The article looks real enough upon first glance. Like someone scanned it out of a real magazine. Speaking of that, it’s often attributed to Good Housekeeping. However, if you look closely at the top it was supposedly published by Housekeeping Monthly on May 13, 1955.

I say “supposedly” because after doing some snooping using Snopes, this article may be a fake. Snopes’s jury is still out on that, but they do know the picture accompanying it never appeared with any real article. It was taken from a 1957 cover of another magazine.

But the text may be based on a passage from a home ec textbook circa that era. One that hasn’t turned up yet. (Snopes hasn’t found one with this specific list, but they’ve found some with similar themes. That’s why they’re not ruling out it may have come from a yet unrevealed textbook and why they’ve labeled the truth status of this article “undertermined.”)

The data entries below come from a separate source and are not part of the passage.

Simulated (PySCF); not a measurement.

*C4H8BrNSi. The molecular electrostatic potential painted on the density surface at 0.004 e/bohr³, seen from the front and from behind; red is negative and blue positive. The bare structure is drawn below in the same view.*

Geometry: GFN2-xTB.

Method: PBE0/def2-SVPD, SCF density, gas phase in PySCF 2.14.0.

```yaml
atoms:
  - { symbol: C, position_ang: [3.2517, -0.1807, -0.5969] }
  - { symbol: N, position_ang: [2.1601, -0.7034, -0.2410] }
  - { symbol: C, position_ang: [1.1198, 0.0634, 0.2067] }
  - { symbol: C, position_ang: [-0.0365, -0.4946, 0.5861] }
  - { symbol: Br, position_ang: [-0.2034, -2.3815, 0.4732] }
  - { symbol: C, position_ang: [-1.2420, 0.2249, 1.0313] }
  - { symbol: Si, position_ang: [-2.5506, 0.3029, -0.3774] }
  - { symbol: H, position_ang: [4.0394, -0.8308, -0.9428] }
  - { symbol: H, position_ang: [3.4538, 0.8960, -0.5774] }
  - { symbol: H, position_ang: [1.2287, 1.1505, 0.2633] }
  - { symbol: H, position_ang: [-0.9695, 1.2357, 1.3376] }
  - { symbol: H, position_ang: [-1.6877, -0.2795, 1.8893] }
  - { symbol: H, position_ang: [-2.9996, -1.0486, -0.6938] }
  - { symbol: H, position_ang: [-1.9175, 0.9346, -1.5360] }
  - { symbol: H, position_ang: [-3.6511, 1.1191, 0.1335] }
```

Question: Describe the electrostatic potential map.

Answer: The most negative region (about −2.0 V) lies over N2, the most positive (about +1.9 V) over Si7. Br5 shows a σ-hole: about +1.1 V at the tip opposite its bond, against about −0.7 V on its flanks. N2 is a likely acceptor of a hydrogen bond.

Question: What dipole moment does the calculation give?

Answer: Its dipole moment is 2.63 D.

One thing they do admit is real is the “attitude” conveyed in the article -–to an extent. (I liked their term for it: the “joy through subservience era.”)

If a woman chose to marry, then she chose for her place to be in the home tending to hearth and kidlets. Her work was viewed as important, just not as important as her bread-winning husband’s. That’s how it was. Everyone accepted it.

Times are different now –or are they? What attitudes do we currently hold that might seem laughable come 50 years from now? I can think of a few, What about you?